If you have spent any time managing Terraform configurations across more than a couple of environments, you have probably felt the pain that Terragrunt was built to solve.

You write a clean Terraform module for, say, an S3 bucket. Then you need that same bucket in development, staging, and production. Suddenly you are copying and pasting the same backend configuration block, the same provider block, the same variable definitions — across three directories, then six, then twelve as your infrastructure grows. Any change to that shared configuration means finding every copy and updating them one by one.

Terragrunt fixes that. It is a thin wrapper that sits on top of Terraform or OpenTofu and handles the repetitive scaffolding so your actual infrastructure definitions stay clean and consistent.

This guide explains what Terragrunt is, how it works in practice, when it makes sense to use it, and when it does not.

What Is Terragrunt?

Terragrunt is an open source tool built by Gruntwork that sits on top of Terraform or OpenTofu. It does not replace either tool — it calls them under the hood, just like a wrapper. What it adds is a layer of organisation and configuration management that Terraform and OpenTofu deliberately leave to the user to figure out.

The core idea is DRY: Don’t Repeat Yourself. In software development, DRY is a basic principle that says you should define something once and reference it everywhere it is needed, rather than copying it each time. Terraform is excellent at defining infrastructure as code, but it gives teams very little help with keeping that code DRY across environments, accounts, and regions. That is the gap Terragrunt fills.

💡  Think of it this way: Terraform defines what your infrastructure looks like. Terragrunt defines how you organise and run Terraform across many environments without copying the same configuration over and over.

Terragrunt reached version 1.0 in March 2026 — a significant milestone that signals its maturity and the Gruntwork team’s commitment to a stable, long-term API. It supports both Terraform and OpenTofu as its underlying execution engine, and current releases default to OpenTofu.

The Problem Terragrunt Solves

To understand why Terragrunt exists, it helps to look at the specific friction points that come up as Terraform configurations grow.
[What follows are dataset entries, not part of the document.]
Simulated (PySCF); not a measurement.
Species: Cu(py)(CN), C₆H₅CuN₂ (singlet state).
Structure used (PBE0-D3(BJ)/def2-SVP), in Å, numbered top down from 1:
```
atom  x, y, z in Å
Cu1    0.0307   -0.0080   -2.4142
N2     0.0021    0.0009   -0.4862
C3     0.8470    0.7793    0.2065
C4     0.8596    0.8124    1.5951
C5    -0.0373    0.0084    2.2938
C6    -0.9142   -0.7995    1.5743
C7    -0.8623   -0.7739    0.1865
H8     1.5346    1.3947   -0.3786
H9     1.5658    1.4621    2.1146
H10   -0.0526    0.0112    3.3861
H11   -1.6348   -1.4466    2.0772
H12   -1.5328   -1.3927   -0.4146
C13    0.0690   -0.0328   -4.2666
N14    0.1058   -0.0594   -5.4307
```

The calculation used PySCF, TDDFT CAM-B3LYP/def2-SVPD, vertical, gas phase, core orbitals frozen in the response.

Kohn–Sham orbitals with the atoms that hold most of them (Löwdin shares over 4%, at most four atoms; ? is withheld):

The Backend Configuration Problem

Every Terraform project needs a backend configuration that tells it where to store state. For a single environment, this is straightforward:

terraform {
  backend "s3" {
    bucket         = "my-company-state"
    key            = "prod/terraform.tfstate"
    region         = "us-east-1"
    dynamodb_table = "terraform-locks"
    encrypt        = true
  }
}

Now multiply this across twenty environments in three regions, each with a slightly different key path. That is sixty versions of nearly identical configuration blocks. Change the bucket name and you are making sixty edits.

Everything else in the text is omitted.